The Great Bay Reserve offers a diversity of land and water areas around the estuary, such as salt marshes, rocky shores, bluffs, woodlands, open fields, and riverine systems and tidal waters. It has a rich cultural history and was the first major commercial waterway developed by the early settlers.
The National Estuarine Research Reserve System (NERRS) is a nation-wide network of state-owned and -managed coastal protected areas. These are designated and supported by the National Oceanic and Atmospheric Administration (NOAA) under the United States Department of Commerce.
The New Hampshire Fish and Game Department under the Marine Fisheries Division manages the Great Bay NERR. Designated in 1989, the Reserve's primary purpose is to promote the wise use and management of the Great Bay Estuary. Encompassing over 25,000 acres of tidal waters and uplands, the Reserve is part of the Atlantic Flyway and is located in the Arcadian bioregion.

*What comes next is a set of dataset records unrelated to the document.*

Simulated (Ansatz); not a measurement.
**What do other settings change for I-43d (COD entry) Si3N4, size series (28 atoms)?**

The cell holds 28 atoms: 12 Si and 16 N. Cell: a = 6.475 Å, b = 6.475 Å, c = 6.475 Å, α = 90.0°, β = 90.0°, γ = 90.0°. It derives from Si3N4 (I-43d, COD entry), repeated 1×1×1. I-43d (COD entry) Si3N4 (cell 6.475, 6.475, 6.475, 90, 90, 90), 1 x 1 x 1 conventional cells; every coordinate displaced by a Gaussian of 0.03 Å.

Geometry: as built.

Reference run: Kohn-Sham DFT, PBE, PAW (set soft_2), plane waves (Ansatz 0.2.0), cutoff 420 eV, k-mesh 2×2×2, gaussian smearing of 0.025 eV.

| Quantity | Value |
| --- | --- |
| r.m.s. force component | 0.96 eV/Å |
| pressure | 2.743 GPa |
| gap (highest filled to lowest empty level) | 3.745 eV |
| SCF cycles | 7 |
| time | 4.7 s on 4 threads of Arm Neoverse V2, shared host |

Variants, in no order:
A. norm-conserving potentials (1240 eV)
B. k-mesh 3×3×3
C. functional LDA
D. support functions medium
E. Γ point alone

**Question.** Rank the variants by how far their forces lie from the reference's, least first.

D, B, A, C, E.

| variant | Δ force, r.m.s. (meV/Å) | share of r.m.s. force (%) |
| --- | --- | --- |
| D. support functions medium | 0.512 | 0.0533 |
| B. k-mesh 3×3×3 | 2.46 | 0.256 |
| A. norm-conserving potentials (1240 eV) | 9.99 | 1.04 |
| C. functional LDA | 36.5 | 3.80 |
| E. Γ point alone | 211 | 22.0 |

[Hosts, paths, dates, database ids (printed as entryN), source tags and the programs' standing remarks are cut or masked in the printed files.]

The Great Bay Estuary begins at the mouth of the Piscataqua River. Tides carry salt water into the estuary twice daily from the Atlantic Ocean. Here it mingles with the fresh water influence from the various rivers that empty into Great Bay. New Hampshire has the shortest coastline of any state, but those 18 miles increase to 150 miles of tidal shoreline when the Great Bay Estuary is included. It is one of the largest estuaries on the Atlantic Coast and at 10 miles inland is one of the most recessed.
Approximately 14,000 years ago, following the melting of the glaciers, the Great Bay Estuary was formed. The glacial melt waters contributed to rising ocean waters, which flooded the land and filled the river valleys that make up Great Bay today.
There are five very different water-dominated habitats that make up the Great Bay. In order of abundance they are: eelgrass meadows, mudflats, salt marsh, channel bottom, and rocky intertidal. These habitats are home to 162 bird, fish and plant species (23 of which are threatened or endangered), countless invertebrate species and even the occasional harbor seal.
Eelgrass is one of a very few underwater marine flowering plants. It has many functions in the estuarine system. The eelgrass community provides habitat for several organisms, especially the young of fish and invertebrates. Eelgrass roots help stabilize the bottom sediments. Eelgrass plants help maintain water quality and clarity by filtering the water allowing sediments to settle and then using the excess nutrients for growth.
More than half of Great Bay is exposed as mudflats at low tide. Worms, soft-shelled clams, mud snails, green crabs, wading birds, horseshoe crabs and many other animals utilize the extensive mudflat habitat for feeding, reproduction and protection from predators.
The channel bottom habitat provides a place for fish and invertebrates to move to at low tide. It is also the preferred habitat for oysters, a highly specialized animal that only live in estuaries.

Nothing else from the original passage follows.